Section 2241 habeas corpus petitions "are generally reserved for challenges to the execution of a sentence or the nature of confinement, not the validity of the sentence itself or the fact of confinement." Vieux v. Warden, 616 F. App'x 891, 896 (11th Cir. 2015) (internal punctuation and citation omitted). Ordinarily, an action in which an individual seeks to collaterally attack "the validity of a federal sentence must be brought under § 2255," in the district of conviction. 28 U.S.C. § 2255(a); Turner v. Warden Coleman FCI (Medium), 709 F.3d 1328, 1333 (11th Cir. 2013). To utilize Section 2241 to attack the validity of a federal sentence or conviction, a petitioner must show that the remedy afforded under Section 2255 is "inadequate or ineffective". Taylor v. Warden, FCI Marianna, 557 F. App'x 911, 913 (11th Cir. 2014); Turner, 709 F.3d at 1333 (noting the petitioner bears the burden of establishing that the remedy under Section 2255 was inadequate or ineffective to test the legality of his detention). A motion to vacate covers only challenges to the validity of a sentence, but the saving clause and a petition for a writ of habeas corpus cover challenges to the execution of a sentence. Cf. Antonelli v. Warden, U.S.P. Atlanta, 542 F.3d 1348, 1351 n.1 (11th Cir. 2008) ("It is well-settled that a § 2255 motion to vacate is a separate and distinct remedy from habeas corpus proper. . . . A prisoner in custody pursuant to a federal court judgment may proceed under § 2241 only when he raises claims outside the scope of § 2255(a), that is, claims concerning execution of his sentence.") (internal citations omitted)); United States v. Flores, 616 F.2d 840, 842 (5th Cir. 1980) ("[The prisoner's] appropriate remedy is under § 2255, not 28 U.S.C. § 2241, since the alleged errors occurred at or prior to sentencing.").

Section 2255(e) provides:

An application for a writ of habeas corpus in behalf of a prisoner who is authorized to apply for relief by motion pursuant to this section, shall not be entertained if it appears that the applicant has failed to apply for relief, by motion, to the court which sentenced him, or that such court has denied him relief, unless it also appears that the remedy by motion is inadequate or ineffective to test the legality of his detention.
28 U.S. C. § 2255(e) (emphasis added). The above-emphasized portion of Section 2255(e) is referred to as the "saving clause." "Section 2255(e) makes clear that a motion to vacate is the exclusive mechanism for a federal prisoner to seek collateral relief unless he can satisfy" the saving clause. McCarthan, 851 F.3d at 1081.

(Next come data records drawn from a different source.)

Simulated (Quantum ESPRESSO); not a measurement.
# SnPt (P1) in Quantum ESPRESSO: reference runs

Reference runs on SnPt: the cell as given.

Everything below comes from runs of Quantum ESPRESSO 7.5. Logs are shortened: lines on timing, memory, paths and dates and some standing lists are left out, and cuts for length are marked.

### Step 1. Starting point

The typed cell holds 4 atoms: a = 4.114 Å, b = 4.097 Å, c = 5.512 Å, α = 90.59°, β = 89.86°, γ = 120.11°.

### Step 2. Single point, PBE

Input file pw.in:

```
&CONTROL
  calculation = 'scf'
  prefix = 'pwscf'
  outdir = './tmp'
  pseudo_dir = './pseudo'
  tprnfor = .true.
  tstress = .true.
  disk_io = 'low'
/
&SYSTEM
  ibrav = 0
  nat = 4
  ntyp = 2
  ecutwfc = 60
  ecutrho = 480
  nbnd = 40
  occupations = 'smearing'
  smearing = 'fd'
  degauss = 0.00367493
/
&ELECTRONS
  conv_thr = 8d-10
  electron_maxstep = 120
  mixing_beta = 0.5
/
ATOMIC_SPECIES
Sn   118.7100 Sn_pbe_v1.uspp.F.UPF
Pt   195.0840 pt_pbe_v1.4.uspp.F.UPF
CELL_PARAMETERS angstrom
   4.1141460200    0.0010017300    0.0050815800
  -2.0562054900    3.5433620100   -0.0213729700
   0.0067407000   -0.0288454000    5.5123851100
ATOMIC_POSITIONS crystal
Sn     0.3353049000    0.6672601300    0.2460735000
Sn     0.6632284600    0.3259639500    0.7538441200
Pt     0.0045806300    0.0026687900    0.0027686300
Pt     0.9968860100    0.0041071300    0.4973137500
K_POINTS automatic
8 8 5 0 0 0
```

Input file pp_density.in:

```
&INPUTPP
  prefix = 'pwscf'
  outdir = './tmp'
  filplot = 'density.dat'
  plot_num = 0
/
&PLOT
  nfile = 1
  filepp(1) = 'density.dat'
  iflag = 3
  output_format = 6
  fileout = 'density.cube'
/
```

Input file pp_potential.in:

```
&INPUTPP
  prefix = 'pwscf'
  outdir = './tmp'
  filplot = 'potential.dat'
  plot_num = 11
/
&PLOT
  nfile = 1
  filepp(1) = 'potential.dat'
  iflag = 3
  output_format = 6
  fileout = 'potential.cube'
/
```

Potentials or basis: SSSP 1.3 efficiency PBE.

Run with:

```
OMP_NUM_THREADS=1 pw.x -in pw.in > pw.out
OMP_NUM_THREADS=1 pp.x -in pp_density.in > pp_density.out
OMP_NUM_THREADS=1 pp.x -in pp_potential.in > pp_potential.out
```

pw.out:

For years, lower courts were to utilize a test (synthesized in footnote 1, supra) to determine whether a petitioner seeking habeas corpus relief pursuant to Section 2241 met the saving clause and could proceed with a Section 2241 petition. However, the Eleventh Circuit has determined its "precedents have ignored the text" of Section 2255. McCarthan, 851 F.3d at 1080. The McCarthan court took "the rare step of overruling [Eleventh Circuit] precedents for three reasons. First, they are wholly divorced from the text. Second, reliance interests are minimal. And third, our precedents have proved unworkable. Continuing to follow these erroneous precedents would do more harm than good." Id. at 1096.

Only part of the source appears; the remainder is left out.